Electronic Nose Drift Suppression Based on Smooth Conditional Domain Adversarial Networks

Sensors 2024, 24(4), 1319; https://doi.org/10.3390/s24041319
by Huichao Zhu, Yu Wu, Ge Yang, Ruijie Song, Jun Yu and Jianwei Zhang *
Reviewer 1: Anonymous
Reviewer 2: Anonymous
Sensors 2024, 24(4), 1319; https://doi.org/10.3390/s24041319
Submission received: 15 January 2024 / Revised: 31 January 2024 / Accepted: 12 February 2024 / Published: 18 February 2024
(This article belongs to the Special Issue Electronic Noses III)

Round 1

Reviewer 1 Report

Comments and Suggestions for Authors

H. Zhu et al. address the challenge of electronic nose drift by introducing CDAN+SAM, a deep transfer learning methodology. The approach utilizes feature extractors and domain discriminators to capture shared features from drift and clean data, enhancing model generalization. CDAN+SAM offers advantages such as semi-supervised learning, accommodation of inter-class correlations, and improved ease of training compared to conventional methods. Experimental results on two datasets demonstrate the methodology's efficiency and effectiveness in mitigating drift compared to state-of-the-art techniques. The paper is well organized and informative. The reviewer's comments are below:

1)  Could you provide more details on the reproducibility of the methodology? Specifically, are the hyperparameters, dataset details, and implementation specifics thoroughly documented to facilitate reproducibility by other researchers?
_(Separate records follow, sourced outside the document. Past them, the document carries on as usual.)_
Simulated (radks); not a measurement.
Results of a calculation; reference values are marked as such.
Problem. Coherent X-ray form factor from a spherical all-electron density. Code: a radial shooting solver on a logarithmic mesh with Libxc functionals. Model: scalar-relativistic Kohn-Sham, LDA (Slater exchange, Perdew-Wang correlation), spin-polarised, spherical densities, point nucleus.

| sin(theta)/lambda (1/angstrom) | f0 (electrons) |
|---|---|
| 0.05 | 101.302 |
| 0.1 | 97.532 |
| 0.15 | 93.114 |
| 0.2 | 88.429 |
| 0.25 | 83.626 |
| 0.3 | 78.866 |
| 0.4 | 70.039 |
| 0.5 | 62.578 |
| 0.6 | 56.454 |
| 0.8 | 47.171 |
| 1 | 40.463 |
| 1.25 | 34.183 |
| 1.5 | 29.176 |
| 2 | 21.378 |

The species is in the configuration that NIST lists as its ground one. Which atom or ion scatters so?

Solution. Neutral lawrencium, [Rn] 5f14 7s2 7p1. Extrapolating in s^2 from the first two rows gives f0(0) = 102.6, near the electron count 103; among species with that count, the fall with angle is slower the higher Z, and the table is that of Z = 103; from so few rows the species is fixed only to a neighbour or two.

2) Considering the potential application of the proposed framework in real-world scenarios, could you discuss the scalability of CDAN+SAM? How does the computational complexity scale with larger datasets, and are there any practical considerations or constraints in terms of hardware requirements for implementing this methodology in a real-world sensor network?

3) Could you elaborate on the sensitivity of CDAN+SAM to different magnitudes of drift? Does the methodology exhibit consistent effectiveness across various levels of drift, and are there specific conditions where its performance might be more or less pronounced?

4) Does the methodology exhibit general applicability to different types of sensors, or is it tailored specifically to electronic nose data? 

5) Could you please provide insights into potential future directions for research building upon this work? 

According to the above comments, I recommend a major revision.

Good luck.

Comments on the Quality of English Language

N/A

Author Response

Please see the attachment.

Author Response File: Author Response.pdf

Reviewer 2 Report

Comments and Suggestions for Authors

The paper presents interesting founding on algorithms for drift suppression. However some minjor revision needs to be done before publication.

First, too many abbreviations are used, making it very difficult for understanding. For example, CDAN and SAM are given in abstract without full name. Impossible to understand.  The same exists in the text.what does it mean of Ir in Table 3 and 6?

Second, no need to use abbreviations in Figures, such as P, F, C, D, FS,FT. Please use full name.

Thirdly, Figure 3 is impossible to read. Please adjust the size of notation.

Forthly, regarding figure 4 and 6, did you use 5-fold validation? Please add the error in the figure 4 and 6. The error and reliablity of the algorithms are needed.

 

 

 

Comments on the Quality of English Language

the english needs improvement. some errors like plural of noun and space (taken.carbon,formaldehyde in Line 2018, No spacing in keywords: Anti-drift,Electronic nose,Transfer learning,Deep learning) can be detected

Author Response

Please see the attachment.

Author Response File: Author Response.pdf

Reviewer 3 Report

Comments and Suggestions for Authors

The introductory sentence of the abstract should give general information about the subject of the article. Unfortunately, it wasn't a good opening sentence. Edit the second sentence.

There must be a space after the period at the end of the sentence. Check out the full article.

Give the meanings of CDAN+SAM and DANN and MDANN in the summary.

The texts on the axes of the graphs in Figure 3 and Figure 5 are not readable.

In order to better understand this article, a flow diagram must be drawn for the processes performed.

I found the conclusions part of the study very inadequate.

At the end of the introduction section, the contributions of the study to the literature should be given in detail. “Chongqing University[40].” There must be a space before the reference. There are many errors like this in the article. Please check.

The article must be language checked.

Two datasets were used in the article. Accordingly, two different sets of results were obtained. These results are given comparatively. But it should be explained with reasons. So there should be more comments in the Results section. The study is not explained in detail. Frankly, what was said did not satisfy me.

Comments on the Quality of English Language

Language and spelling must be checked.

Author Response

Please see the attachment.

Author Response File: Author Response.pdf

Round 2

Reviewer 3 Report

Comments and Suggestions for Authors

The requested changes have been made. The article is acceptable in its current state.